Steak, Collards, and Taxes

Councilman James “Smuggie” Mitchell dishes about his astronaut wife and his streetcar dreams
Peter Taylor
Mitchell championed moving the Knights baseball stadium to Charlotte.

Stepping through the door of Simmons Soul Food, James “Smuggie” Mitchell fist bumps the guy in the first booth, pivots to grin at a table of women, and turns again, greeting the people shouting hello from the back of the restaurant.

The walls of this popular North Graham Street dive are crowded with photos of its celebrity fans. As Mitchell makes his way to a booth, which a waitress rushes to clear for him, the longtime Charlotte city councilman stops to pat a picture of a beautiful astronaut hanging on the wall of fame. It’s his bride, Joan Higginbotham, the third African American woman to travel to space. They married last June. “But we got off to a rocky start,” he says, laughing. “She never liked elected officials.”

He sits, ordering the cubed steak without pausing to consult a menu or interrupt his story.
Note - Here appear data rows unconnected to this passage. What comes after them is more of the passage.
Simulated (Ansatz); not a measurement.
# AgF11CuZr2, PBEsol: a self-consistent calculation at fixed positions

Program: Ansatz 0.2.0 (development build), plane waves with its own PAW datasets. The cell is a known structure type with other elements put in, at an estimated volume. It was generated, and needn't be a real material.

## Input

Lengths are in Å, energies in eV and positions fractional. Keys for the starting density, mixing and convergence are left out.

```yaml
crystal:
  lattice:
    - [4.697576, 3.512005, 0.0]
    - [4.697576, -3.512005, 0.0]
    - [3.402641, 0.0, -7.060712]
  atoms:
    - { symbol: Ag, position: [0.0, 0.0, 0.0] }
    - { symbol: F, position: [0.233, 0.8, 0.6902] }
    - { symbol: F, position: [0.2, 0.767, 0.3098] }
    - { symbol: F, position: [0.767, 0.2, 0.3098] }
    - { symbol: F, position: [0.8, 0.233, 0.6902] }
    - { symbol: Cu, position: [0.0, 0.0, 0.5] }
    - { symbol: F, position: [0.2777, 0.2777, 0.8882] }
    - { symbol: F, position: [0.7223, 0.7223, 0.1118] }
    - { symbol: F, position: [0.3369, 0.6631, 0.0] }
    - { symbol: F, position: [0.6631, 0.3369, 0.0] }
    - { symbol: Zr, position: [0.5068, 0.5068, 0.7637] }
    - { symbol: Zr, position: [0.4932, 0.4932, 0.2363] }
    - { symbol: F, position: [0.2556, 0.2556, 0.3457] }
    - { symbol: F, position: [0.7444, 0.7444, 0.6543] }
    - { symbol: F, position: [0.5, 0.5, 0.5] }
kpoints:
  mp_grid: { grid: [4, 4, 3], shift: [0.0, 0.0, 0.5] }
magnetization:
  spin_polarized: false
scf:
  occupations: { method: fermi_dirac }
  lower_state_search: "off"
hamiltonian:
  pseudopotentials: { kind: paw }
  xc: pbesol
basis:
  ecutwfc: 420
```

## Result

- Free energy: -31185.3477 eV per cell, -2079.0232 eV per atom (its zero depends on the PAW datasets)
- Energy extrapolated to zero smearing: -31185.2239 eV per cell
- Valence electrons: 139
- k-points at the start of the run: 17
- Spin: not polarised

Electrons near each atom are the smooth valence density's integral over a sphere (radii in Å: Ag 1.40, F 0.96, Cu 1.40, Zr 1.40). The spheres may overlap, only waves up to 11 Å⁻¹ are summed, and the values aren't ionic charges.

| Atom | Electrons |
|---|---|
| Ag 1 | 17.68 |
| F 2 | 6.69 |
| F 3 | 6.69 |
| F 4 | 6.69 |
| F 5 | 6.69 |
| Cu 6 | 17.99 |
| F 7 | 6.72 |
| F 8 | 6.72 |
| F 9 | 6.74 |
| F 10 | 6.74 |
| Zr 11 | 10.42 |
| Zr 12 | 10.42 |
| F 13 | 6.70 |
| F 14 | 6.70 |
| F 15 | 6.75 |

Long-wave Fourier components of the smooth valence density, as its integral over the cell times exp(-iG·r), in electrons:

Mitchell met Higginbotham in Washington, D.C., while he was climbing his way to the top rung of the National League of Cities advocacy group. As president of the group, he was required to travel a lot, and his absence upset some of the constituents in his district, which covers a northwestern swath of the city from North Tryon to Mount Holly-Huntersville Road. But Mitchell didn’t flinch. He says he does what he thinks is right, even if it could cost him voters. “I’m not the typical politician,” he says. “My wife thinks it’s because I have a heart,” he adds in a stage whisper.

Besides, his travels gave him more knowledge to share with Charlotte. “The worst thing a city can do is sit still,” he says. Especially when question marks punctuate the economic situation.

That’s why he championed moving the Knights baseball stadium to Charlotte (and to his district) and having the city chip in $8 million to cover some of the cost. It’s also why he voted for the $900 million capital improve- ment plan that was shelved after City Council balked at raising taxes.

“That’s where we lost the battle,” he says. “With the word taxes.” He laughs. “Right now, everyone in District Two is loving me because there was no tax increase.” But Mitchell favored the improvement plan; he considered it modest. “If you live in a two-hundred-thousand-dollar home, you’d be paying an extra eighty dollars,” he says. “You’re not going to lose that home over that.”

Mitchell is no stranger to conflict. In 2011, his ex-wife, Vivian Mitchell, campaigned (unsuccessfully) to oust him from his council seat. He has also been fighting for years to get the streetcar line extended through his district. He thinks the project will boost the area’s accessibility and its reputation.

But in an era when the word tax is political kryptonite, why wouldn’t he worry that his support for the tax hike could cost him voters? “I truly think no one would get voted out [of City Council] for raising taxes,” he says. “To kick me out of office for one issue … ” He shrugs, pausing to chew some collards.

“Look, the easiest thing I could do is nothing,” he says. “That way I’m everybody’s friend. But I’m not like that. Charlotte’s not like that. We’re a bold city.”